Scientific American, v 38 (ns) no 9, p 129, 2 March 1878
Patent Office Models
We have before us an argument in favor of the abolition or modification of the patent office model system, prepared by Mr. H. Howson, of Philadelphia, to support a petition in that behalf, which has been signed and forwarded to Congress by numerous patentees and others interested in patents. Mr. Howson is himself a patent solicitor of long experience. That he has carefully studied the question he discusses is evident from the exceedingly able and exhaustive manner in which he marshals his statements, with which probably a majority of our readers will fully concur.
The principal points of Mr. Howson's argument -- to which we shall have further reference hereafter -- are summed up in the following ten sentences.
First. That it has hitherto been the practice of the Commissioner of Patents, under the law, to demand a model with every application for a patent in which the character of the invention admits of one.
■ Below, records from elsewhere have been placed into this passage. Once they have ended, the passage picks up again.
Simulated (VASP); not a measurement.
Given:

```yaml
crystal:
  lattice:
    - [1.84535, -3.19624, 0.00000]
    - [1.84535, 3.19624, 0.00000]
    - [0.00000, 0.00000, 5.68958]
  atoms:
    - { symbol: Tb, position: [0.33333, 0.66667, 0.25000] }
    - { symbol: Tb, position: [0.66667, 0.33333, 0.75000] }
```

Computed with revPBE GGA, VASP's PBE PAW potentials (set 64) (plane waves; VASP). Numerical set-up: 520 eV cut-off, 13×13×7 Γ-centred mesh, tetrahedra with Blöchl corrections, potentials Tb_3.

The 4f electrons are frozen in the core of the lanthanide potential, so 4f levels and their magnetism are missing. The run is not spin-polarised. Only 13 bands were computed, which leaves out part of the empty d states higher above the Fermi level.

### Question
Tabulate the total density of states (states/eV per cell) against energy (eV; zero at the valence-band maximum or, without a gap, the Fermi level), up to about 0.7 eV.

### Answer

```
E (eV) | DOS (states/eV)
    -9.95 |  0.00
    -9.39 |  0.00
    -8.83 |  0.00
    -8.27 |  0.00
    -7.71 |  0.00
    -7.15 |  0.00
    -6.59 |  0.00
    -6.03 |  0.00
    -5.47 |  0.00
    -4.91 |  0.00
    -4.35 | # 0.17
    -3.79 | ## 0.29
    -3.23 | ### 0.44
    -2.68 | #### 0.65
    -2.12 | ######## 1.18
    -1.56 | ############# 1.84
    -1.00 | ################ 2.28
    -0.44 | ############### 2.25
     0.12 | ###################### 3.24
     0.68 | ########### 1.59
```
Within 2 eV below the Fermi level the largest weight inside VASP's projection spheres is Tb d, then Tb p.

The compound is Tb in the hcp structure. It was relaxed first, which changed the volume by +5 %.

Second. That the making of these models is a serious tax on inventors, involves the premature exposure of inventions, and needless delay in making up applications for patents, and detracts from the revenue of the Patent Office, because the demand for models frequently deters inventors from making applications.
Third. That models are not as a rule necessary for attorneys in preparing applications for patents, or for Examiners of the Patent Office in the performance of their duties.
Fourth. That with rare exceptions complete well executed drawings afford more ready means of determining the character of an invention, and should be, in any case admitting of them sufficient for the interpretation of the specifications forming part of the patent.
Fifth. That owing to the furnishing of models, there is a tendency in the Patent Office to admit drawings which are wanting in fullness and perspicuity, and which would not be admitted in the absence of models, an evil resulting in the delivery of patents which cannot be easily understood without the aid of models.
Sixth. That the models deposited in the Patent Office occupy a large amount of space which could be devoted to much more useful purposes.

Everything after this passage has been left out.